Let's clear up some things about gold.
1) It's valuable because it's valued ..
That's pretty much it, it's kind of rare, its shiny, it "stands alone" as a noble metal that doesn't easily react.
2) Much needed - it's used in jewellry, it's essential in high end long life zero maintaince space electronics ... a great deal of other uses (Gold Speaker Cables!!) are just pure performative BD (ie. it's not "essential") - other metals are in the same ballpark for conductivity, etc.
3) The greatest single application for gold, once mined at great expense, is to be formed into ingots and sit about as bullion as "proof" of work (digging a super pit and spending > billion to recover it per annum) and proof of wealth.
It's more or less solid crypto that persists after the power goes out, can be worn as shiny jewellery, and has some neat niche applications that it is essential for.
I'm not a huge cyrpto fan, although I did hang on the cypher punk boards where the bitcoin paper was first announced (as I have a math background) - I'm no fan of the vast amount of energy wasted (IMHO) on both gold extraction and bitcoin mining.
They're saying that gold is a cryptocurrency-like asset. Gold's value is primarily that looks cool and it serves as proof of work: the work of finding, mining, and processing it.
So basically, cryptocurrency (i.e. proof of work limited shiny token) has "a long history of a solid investment that goes back to ancient times on a global scale"
According to the ancestor post, gold's unique practical properties (like for electronics) constitute very little of its market value. Most of its value comes from its unique property of looking pretty and its scarcity due to work needed to obtain it, which is again the same as cryptocurrency.
Permissionless, as in don’t need anyone’s approval and anyone can participate, transfer of value backed by trustless, as in don’t need to trust anyone’s word for it, global consensus system.
Your sarcastic reply was unnecessary, if you read my post you’ll see I carved out the case you’re talking about. Time will tell.
If you can’t see literally any axis along which Bitcoin and gold are comparable, then I can’t really help you. It’s obvious there are some ways the two are comparable, even if you think these comparisons are weak or ultimately insufficient to hold up the price.
....Actually, lots of people have been saying cryptocurrency is or would be more compelling than gold or fiat for several years now, and deriding those of us who disagreed with phrasing like "how do you like being poor?"
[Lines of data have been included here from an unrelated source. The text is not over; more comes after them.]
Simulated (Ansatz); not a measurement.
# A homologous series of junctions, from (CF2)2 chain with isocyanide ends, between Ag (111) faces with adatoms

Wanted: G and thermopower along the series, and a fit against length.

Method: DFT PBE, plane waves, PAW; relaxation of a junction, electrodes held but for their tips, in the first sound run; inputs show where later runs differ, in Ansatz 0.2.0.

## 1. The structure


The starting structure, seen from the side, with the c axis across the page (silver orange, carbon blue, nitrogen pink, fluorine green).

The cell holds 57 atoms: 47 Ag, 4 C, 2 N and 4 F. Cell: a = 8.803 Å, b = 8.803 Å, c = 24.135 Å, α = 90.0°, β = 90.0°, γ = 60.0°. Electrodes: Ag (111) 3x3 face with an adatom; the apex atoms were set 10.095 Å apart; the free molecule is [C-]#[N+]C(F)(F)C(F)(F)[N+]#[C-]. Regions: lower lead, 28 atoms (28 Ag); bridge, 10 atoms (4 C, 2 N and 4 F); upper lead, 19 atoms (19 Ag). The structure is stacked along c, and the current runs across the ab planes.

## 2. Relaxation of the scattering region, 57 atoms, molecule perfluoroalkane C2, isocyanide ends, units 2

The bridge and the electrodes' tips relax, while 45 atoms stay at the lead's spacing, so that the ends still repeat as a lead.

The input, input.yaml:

Miners will one day decide to hardfork bitcoin to increases the mining rewards, hence increasing the supply. They will of course need to prepare the narrative, and say "it is for the good of bitcoin".
It might be in 10 years, or in 50 years. But on a long enough time-scale, you can be sure of one thing: Bitcoin will change, because it's man-made and because it's mutable/forkable.
I hadn't really considered this before, but I think there's a good chance they'll do something to increase their take-home if bitcoin becomes cheap enough relative to the mining reward that its security becomes threatened. Right now there are lots of people mining bitcoin at a paper loss due to speculation. If they go out of business after a few years, or are forced to sell because "number goes up" doesn't happen, there will be an exodus of mining power, which could then lead to the Bitcoin network being vulnerable to double spend attacks (these have already happened a number of time on networks with less hash power, like Ethereum Classic [not ethereum])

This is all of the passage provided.